Sunday, August 30, 2009


It is challenging to convert a government rented place into a home, even more challenging when a furniture is provided for you too. But there are also some comforting familiarities - the embassy uses the same stock of furniture all over the world and you know what to expect regarding colours and patterns. Plus, we were blessed to be stationed in Beijing a few years ago where markets offered a huge range of fabric, accent details, and reasonably priced tailors, so I stocked on curtains, furniture covers and some interesting decor items. Add to this wise advise of my friend who was an interior decorator by trade and I can say that I am more or less prepared for that challenge, which in no way means that I sail through it with bells and whistles.

This house is unusually big. The first floor consists of a storage room, a laundry room, a foyer and a garage, the second - has a kitchen, a guest room, and a dining room, and the third - four bedrooms. The kids were so unnerved by its grandeur, they requested to share a room. With weeks trickling by and arrival of our HHE the size worked out in our favour - the kids got to have an additional room adjoined to their bedroom, where they can play to their heart content and which can be easily converted to a guest room; my husband had his office; we transferred a big landing on the second floor into a library, and I acquired a wonderful, light lit room where I can write, meditate or just day dream. (Most importantly, I can just close the door and enjoy piece and quiet)

The dinning room caused me the most headache. Its size is around 100 square meters and the ceiling runs up to three meters. As a result what you had is a vast white space, especially disconcerting on the south wall (25 square metres) where it wasn't punctuated by any furniture. In short, the room that was meant to be the heart of the activities - study/dinning/entertaining area- looked cold and hostile.

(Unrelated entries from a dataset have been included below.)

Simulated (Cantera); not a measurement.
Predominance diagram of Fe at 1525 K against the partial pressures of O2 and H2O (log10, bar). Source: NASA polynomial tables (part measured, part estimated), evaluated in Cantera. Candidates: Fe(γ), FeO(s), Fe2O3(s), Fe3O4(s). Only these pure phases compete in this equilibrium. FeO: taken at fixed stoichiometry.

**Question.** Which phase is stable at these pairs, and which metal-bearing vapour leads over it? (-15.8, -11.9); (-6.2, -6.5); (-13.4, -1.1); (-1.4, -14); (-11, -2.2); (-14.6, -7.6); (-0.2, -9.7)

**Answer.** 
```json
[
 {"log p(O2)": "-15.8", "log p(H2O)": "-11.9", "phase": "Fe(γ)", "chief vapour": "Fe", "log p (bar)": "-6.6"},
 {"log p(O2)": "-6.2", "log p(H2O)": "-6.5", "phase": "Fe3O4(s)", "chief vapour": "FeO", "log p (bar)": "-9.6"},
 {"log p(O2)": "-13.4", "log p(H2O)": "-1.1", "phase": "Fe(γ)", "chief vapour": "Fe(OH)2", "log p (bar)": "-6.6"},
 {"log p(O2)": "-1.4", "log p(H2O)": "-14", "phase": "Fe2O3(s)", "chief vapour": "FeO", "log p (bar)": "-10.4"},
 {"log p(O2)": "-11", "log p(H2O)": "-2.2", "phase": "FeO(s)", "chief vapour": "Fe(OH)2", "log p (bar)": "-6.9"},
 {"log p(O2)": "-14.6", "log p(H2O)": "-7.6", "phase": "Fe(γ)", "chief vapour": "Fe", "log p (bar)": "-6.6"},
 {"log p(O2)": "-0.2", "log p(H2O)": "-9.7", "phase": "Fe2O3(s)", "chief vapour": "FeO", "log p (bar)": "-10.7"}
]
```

I looked at it and looked at it and looked at it again and came to the conclusion that the south wall had to be painted. (Ok, I like painting. I think that there is nothing like painting to make the house your own; I even put rollers and trays in our air shipment, so there is a slight chance that I would have found the reason to paint something around here sooner or later.) Anyway, off to the pursuit of paint I went. Hm, it made me sound more adventurous and decisive than I am, let me rephrase - I went with our driver. This is a very important bit because though being originally from Moscow I speak Russian, in Azeri I know only greetings and a bit of numbers, which isn't enough for discussing merits of paint and negotiating prices. And mind you, those prices are definitely lower when you converse in Azeri.)

In the first two stores the choices of paint were limited and the mixing of the paint had to be done by me; not something I was ready to undertake. In the third store choices were much better but three males (two clerks and my driver) got very involved into the process of selecting the colour for me, to the point of trying to sway me into completely different colour family. I aimed for warm yellow tones, they were amoured by something closer to dusty pink. I had to politely disengage myself from the heated debate and strolled around the shop to clear my head. There in a corner I found my colour - calm yellow, exactly what I wanted.

To make the long story short I spent around five hours the next day going up and down the ladder with a roller in my hand (they didn't have an extension rodes that fitted my instruments) but the results are well worth it. The colour warmed up the room, created an illusion of smaller space, and made it looked much more inviting.

Now, what can I paint next?

What do you think?

Do you have any tricks to transform rental quarters into home? Do share.


The Expatresse said...

Is that American colonial style furniture I spy? All my embassy friends hated it.

I once had a house with 6 toilets. It was something like 500 m2 with a beautiful tiered garden in the back and a view of the neighbors vineyard.

Now our whole apartment is the size of your dining room.

VC said...

Yes, it sure is. I think that I am used to this furniture by now.

6 toilets house, wow! It must have been a murder to clean it. But a garden! We haven't had a house with a garden so far, though I work onto putting some grass in the back yard here.

Love you Moscow adventures,

Anonymous said...

It looks marvelous! Much better than pink. If you'd like to do more painting, come to France. My apartment is white, white and more white and -- sorrowfully -- they have even "spraypainted" (as they do here, very strange)the gorgeous gilt mirrors over the fireplaces. (Note that while I have three fireplaces, not one works!)